It's not the same, but I am in the age bracket where everyone is having kids. I'm single and can't get pregnant again. My heart breaks a little every time someone announces a pregnancy. It is really hard when it is one of my brothers.
That said, I'll pray for you.
Thank you both.
belle, for years after my son was born I vowed I wasn't going to have more children as I was scared to go through that cycle of having a child, wanting to parent then being pressured into surrendering. I didn't trust anybody enough to get married either.
Eventually I did get married but we didn't have children. I blamed myself and felt I was being punished for my son being adopted. We did find out that it was my husband who would be unlikely to ever to father a child. It's been so hard on him as he is great with children and would have been a great dad.
I do understand what you are going through. People assumed I would have more children because I had one.
Just realized that in my first post I wrote his grandson :grr: when it should have been my grandson.

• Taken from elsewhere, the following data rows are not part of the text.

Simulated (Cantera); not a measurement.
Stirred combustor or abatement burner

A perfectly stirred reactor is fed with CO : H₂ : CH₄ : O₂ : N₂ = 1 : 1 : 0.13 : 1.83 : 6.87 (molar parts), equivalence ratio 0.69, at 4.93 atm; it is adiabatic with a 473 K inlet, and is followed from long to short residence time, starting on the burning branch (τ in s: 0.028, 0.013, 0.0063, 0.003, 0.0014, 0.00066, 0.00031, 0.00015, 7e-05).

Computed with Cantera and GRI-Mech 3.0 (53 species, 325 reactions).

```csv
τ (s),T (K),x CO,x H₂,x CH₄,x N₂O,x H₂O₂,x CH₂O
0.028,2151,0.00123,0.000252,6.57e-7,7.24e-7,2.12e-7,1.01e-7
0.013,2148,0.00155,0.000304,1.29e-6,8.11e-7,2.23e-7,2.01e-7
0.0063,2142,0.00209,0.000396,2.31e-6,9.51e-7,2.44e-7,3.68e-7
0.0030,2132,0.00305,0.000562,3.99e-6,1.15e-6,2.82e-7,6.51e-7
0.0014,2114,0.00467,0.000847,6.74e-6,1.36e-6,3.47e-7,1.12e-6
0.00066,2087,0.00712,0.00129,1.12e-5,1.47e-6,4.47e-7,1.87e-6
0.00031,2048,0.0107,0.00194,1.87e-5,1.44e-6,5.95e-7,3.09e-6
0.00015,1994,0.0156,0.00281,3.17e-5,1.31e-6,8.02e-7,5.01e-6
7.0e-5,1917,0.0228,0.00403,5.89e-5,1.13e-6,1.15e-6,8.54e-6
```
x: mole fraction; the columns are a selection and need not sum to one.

Today I am feeling better in myself and it has helped that I reread an email from a friend I had lost contact with. We first 'met' online in early 2005 on an group for mothers who had surrendered a child and hadn't had more children. We had similar stories including reuniting about the same time with our sons although she did raise her son for the first 5 months of his life. Although we only met once we often spoke to each other on the telephone. Anyway we lost contact about 3 1/3 years ago as she wanted to move on and I felt at that time that us having contact would hold her back. In July I sent her an email as I have often thought about her and missed the friendship. When she responded it was a couple of months later and didn't check my emails properly. She knows I have read her email though and wants contact again as well.